For the most part, we are quick to offer our help at times like these - we know what is needed and what we can do.  But what about those times when we don't know exactly what to do?  Examples of these times could be after the death of a family member, or when someone is struggling with a friend or child whose faith is wavering. A good friend suggested to me that sometimes we are quick to offer non-specific help ("Let me know what I can do for you!").  While well-meaning, that kind of offer is difficult for a person to respond to.  It still feels like an imposition to take them up on the offer.  I know I have said this many times, and honestly, I cannot remember a single time someone has actually asked me to do something for them.  But, when I have said something like "What night this week can I bring you a meal?" it has been much easier for the recipient to accept.  Making our offers of help more specific also allows you to offer something you know you can actually do. 
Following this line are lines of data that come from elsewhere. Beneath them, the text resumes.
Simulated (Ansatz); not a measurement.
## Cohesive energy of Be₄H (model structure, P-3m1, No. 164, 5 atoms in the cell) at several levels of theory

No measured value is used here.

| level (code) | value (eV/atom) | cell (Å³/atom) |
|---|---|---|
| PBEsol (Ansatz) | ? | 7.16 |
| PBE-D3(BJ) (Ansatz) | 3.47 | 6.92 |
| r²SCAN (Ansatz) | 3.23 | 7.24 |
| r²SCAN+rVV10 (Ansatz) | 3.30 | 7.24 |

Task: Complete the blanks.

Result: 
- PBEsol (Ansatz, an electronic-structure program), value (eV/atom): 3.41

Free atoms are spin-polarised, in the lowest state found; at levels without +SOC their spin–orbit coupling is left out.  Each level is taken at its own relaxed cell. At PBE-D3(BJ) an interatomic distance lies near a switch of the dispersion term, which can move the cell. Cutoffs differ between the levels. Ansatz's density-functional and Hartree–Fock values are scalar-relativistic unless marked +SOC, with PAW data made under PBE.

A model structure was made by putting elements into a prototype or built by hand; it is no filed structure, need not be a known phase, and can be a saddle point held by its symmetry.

Offering help is only one half of this. The other half is accepting help when we need it.  That is hard for many of us, isn't it?  It's ok to ask someone to pray for you.  But we balk at asking for someone to go out of their way to do something for us, so we do not ask. That's why we need to become more pro-active, and look for ways to bless one another. It requires creativity perhaps, to come up with a way to bless someone who is going through some kind of difficulty.  Maybe it is a container of chicken soup, or a batch of muffins, running to the grocery store, or showing up to babysit so that they can go to the grocery store ALONE for once, or to a coffee shop for some peace and quiet.  I know many of you are much better at this than I am, so you can probably come up with great ways to share the love of Christ with those who desperately need it.

However, this requires meddling in one another's lives.  It means we have to be willing to ask "How are you REALLY?" .  And when we are asked that question, to answer it honestly.  The Elders are encouraging us this year to be more vulnerable with one another, being quicker to share how we are feeling or where we might be struggling.  I think that this idea of serving one another also fits in well with the challenge the Deacons have set for us this year, to be engaged in service on a regular basis.  Our community groups provide a way for us to be in closer touch with a group of people - how well are we serving the people in our groups?

Giving help and asking for help.  Two sides of the same coin.  I have needed help, and been blessed by the help I was given. I have given help and have been blessed even more by doing so.  Can we build a culture of serving one another at ECC? Are we allowed to meddle in one another's lives enough to learn how to serve one another?  Can we make time in our schedules to care for one another?  I need to grow in this area.  With God's grace and your help, I know I will.